Japanese director Toshi Fujiwara takes a camera and a small crew into the 20km affected zone around the Fukushima nuclear power plant, where everything lays destroyed after a Tsunami and earthquake caused a radiation disaster at the plant. He talks to the people affected by the disaster who are being forced to evacuate by the government.
Fujiwara’s film, while admirable in its intentions and certainly with a worthwhile story to tell, is unfortunately a bit of a slog, repetitive in its testimonial style non-fiction narrative. The story is heartbreaking and many of the people spoken to are interesting enough but it’s all very self-indulgent, manipulative and preachy to the point where it becomes less a powerful exercise in informing the audience as it does one which rams the message down their throat.
It doesn’t exactly help that we have this incessant narration by Arsinée Khanjian, which is a less than subtle way of guilting the audience into connecting with the story and forcing them to feel sorry at every turn. The tragic real life story is enough to do that on its own without this heavy-handed approach.
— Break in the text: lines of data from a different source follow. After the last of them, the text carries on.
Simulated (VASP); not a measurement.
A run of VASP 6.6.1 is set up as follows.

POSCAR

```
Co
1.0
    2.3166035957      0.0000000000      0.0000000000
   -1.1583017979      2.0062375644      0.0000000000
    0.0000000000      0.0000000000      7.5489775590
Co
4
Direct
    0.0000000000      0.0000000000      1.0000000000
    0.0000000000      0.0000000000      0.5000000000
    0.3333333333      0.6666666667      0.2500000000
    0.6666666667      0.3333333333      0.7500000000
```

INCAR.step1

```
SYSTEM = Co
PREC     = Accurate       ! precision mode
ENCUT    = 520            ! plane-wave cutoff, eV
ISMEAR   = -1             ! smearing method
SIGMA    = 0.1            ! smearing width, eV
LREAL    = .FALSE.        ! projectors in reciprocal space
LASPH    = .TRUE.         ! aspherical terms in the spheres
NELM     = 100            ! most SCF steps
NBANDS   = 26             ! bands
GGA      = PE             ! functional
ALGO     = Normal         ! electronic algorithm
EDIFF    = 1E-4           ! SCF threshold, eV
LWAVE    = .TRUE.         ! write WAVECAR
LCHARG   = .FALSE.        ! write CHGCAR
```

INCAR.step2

A raw and unpolished aesthetic adds a stark reality to the proceedings. It may not be what you would call pleasant to look at but it’s in this way No Man’s Zone has a small success – it shouldn’t be nice to look at it. It’s not afraid to show the harsh reality these people have been left to live in.
No Man’s Zone opens with an extended 360 degree tracking shot of a devastated sea front, and is an example of the unfiltered gut punch the film occasionally delivers. But those moments are sadly wasted on a documentary that overall is slow, laboured, repetitive and ultimately inert. A real shame when the subject matter is so devastating.